Two deformation retractions (onto $A$) are homotopic (rel $A$). This is a question from Hatcher's Algebraic Topology (Chapter 0, Question 13):

13. Show that any two deformation retractions $r^0_t$ and $r^1_t$ of a space $X$ onto a subspace $A$ can be joined by a continuous family of deformation retractions $r^s_t, 0 \leq s \leq 1$, of $X$ onto $A$, where continuity means that the map $X \times I \times I \to X$ sending $(x,s,t)$ to $r^s_t(x)$ is continuous.

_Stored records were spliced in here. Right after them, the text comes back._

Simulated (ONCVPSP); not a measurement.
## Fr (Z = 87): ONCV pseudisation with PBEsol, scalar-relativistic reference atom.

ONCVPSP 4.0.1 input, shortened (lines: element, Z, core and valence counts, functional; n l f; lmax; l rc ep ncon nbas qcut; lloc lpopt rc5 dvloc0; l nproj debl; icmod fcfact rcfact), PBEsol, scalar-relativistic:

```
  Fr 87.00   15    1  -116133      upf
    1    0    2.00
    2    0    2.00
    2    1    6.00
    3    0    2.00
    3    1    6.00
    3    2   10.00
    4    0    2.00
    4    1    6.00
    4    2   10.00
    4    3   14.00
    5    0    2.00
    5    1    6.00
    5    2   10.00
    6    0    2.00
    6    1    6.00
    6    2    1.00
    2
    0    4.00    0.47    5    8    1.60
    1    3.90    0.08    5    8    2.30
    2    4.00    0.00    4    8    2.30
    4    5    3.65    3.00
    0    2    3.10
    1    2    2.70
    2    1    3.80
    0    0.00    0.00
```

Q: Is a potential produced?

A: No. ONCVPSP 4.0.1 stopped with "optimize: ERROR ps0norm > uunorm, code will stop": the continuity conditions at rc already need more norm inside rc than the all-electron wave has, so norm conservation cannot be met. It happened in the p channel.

I have the feeling that this problem needs to use techniques and ideas from the Homotopy Extension section of the chapter.  In particular, I have been able to find a homotopy from $r^0_t$ to $r^1_t$, by the following means:
There exists a retraction from $I \times I \to \partial I \times I \cup I \times \{ 0 \}$.  From this we can obtain an retraction
$$
X \times I \times I \to X \times \partial I \times I \cup X \times I \times \{ 0 \}.
$$
The homotopy extension characterization states $(X \times I, X \times \partial I)$ satisfies the homotopy extension property which yields an extension (by the following composition):
$$
X \times I \times I \to X \times \partial I \times I \cup X \times I \times \{ 0 \} \to X,
$$
that agrees with $r^0_t$ and $r^1_t$.
The issue I have is that I can't show that $r^s_t \|_A$ is the identity map.  Nor am I able to show that $r^s_1(X) \subset A$ for all $s$.  Can anyone offer some help here?  Perhaps my idea just isn't going to work and there is something else we are supposed to try here.
 A: I finally figured out a solution to the problem.  It took me a lot of trial and error and making a few leaps of faith to point me in the right direction, so it's hard for me to provide insight into how I arrived at this solution.  But ultimately it steamed from when I was trying to find a homotopy from the two retractions $r^0_1$ to $r^1_1$ while keeping each step as a retraction and fixing $A$ then entire route.  That approach ultimately failed, but it hinted to this solution (and is in fact a non-drastic mondification of the previous homotopy):
Define the homotopy by:
$$
r^s_t =
\begin{cases}
r^0_t \circ r^1_{2st} && 0 \leq s \leq \frac{1}{2} \\
r^0_{2t(1 - s)} \circ r^1_t && \frac{1}{2} \leq s \leq 1 \\
\end{cases}
$$
We claim that this homotopy has the desired properties.  So there is a list of properties we need to verify:
(a) $r^s_t$ is indeed a homotopy from $r^0_t$ to $r^1_t$:


*

*$r^s_t$ is continuous since it's the composition of continuous maps

*$r^0_t = r^0_t \circ r^1_0 = r^0_t$, since $r^1_0 = id_X$.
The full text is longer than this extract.